Streaming guarantees:
head.py reads at most N+1 rows from the file.tail.py keeps a bounded deque(maxlen=N) and emits only the last N rows.sample.py uses reservoir sampling (algorithm R): single pass, O(N) memory regardless of file size.On a 100,000-row / 1.6 MB CSV: head -n 3 runs in ~50 ms, tail -n 3 in ~180 ms, sample -n 5 in ~260 ms.
python3 scripts/inspect.py customers.csv
Output:
file: /path/customers.csv
size: 284 B (284 bytes)
encoding: utf-8
kind: csv
rows: 5
columns: 6
# name type nulls null% distinct sample
----------------------------------------------------------------------------------------------------
1 id int 0 0.00 5 '1', '2', '3'
2 email string 0 0.00 5 'alice@example.com', ...
3 name string 0 0.00 5 'Alice', 'Bob', 'Carol'
4 amount float 1 20.00 4 '42.50', '100.00', '7.25'
5 status string 0 0.00 3 'approved', 'pending', ...
6 signup_date date 0 0.00 5 '2025-01-15', ...

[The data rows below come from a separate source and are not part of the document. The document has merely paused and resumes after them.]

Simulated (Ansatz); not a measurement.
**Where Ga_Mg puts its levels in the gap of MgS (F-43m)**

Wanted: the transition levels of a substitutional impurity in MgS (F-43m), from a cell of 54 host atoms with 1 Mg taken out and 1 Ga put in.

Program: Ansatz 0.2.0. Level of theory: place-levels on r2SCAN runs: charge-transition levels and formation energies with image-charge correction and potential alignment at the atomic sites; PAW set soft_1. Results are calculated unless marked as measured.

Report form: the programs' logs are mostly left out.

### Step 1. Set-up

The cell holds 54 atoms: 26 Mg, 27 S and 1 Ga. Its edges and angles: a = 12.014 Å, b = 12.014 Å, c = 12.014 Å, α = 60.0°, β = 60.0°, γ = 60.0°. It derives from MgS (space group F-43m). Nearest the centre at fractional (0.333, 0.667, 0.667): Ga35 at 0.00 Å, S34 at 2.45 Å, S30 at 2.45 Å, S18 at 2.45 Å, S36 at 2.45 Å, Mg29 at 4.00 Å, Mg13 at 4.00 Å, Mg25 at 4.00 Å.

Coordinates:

Pass --json for machine-readable output that pipes into other tools.
The script auto-detects the dialect (CSV vs TSV vs JSON Lines) and a sensible encoding (utf-8, utf-8-sig, cp1252, latin-1). Type inference takes up to 1000 non-empty values per column and picks the most specific type that fits all of them.
Write a schema.json:
{
"required_columns": ["id", "email", "amount", "status"],
"columns": {
"id": {"type": "int", "required": true, "unique": true, "min": 1},
"email": {"type": "string", "required": true, "regex": ".+@.+\\..+"},
"amount": {"type": "float", "min": 0, "max": 100000},
"status": {"type": "string", "enum": ["pending", "approved", "rejected"]},
"signup_date": {"type": "date"}
}
}
Then:
python3 scripts/validate.py customers.csv --schema schema.json
A clean file exits 0 with verdict: pass. A bad file exits 1 with a detailed error table:
row column kind detail
------------------------------------------------------------------------------------------------
2 email regex_mismatch value did not match regex | value='not-an-email'
2 amount bad_type value does not match type 'float' | value='abc'
3 amount below_min value -50.0 < min 0 | value='-50.00'
3 status not_in_enum value not in allowed set | value='unknown_status'
4 id duplicate_unique value already seen earlier in this column | value='1'
Pass --json for a structured report and --max-errors N to cap collection on huge files.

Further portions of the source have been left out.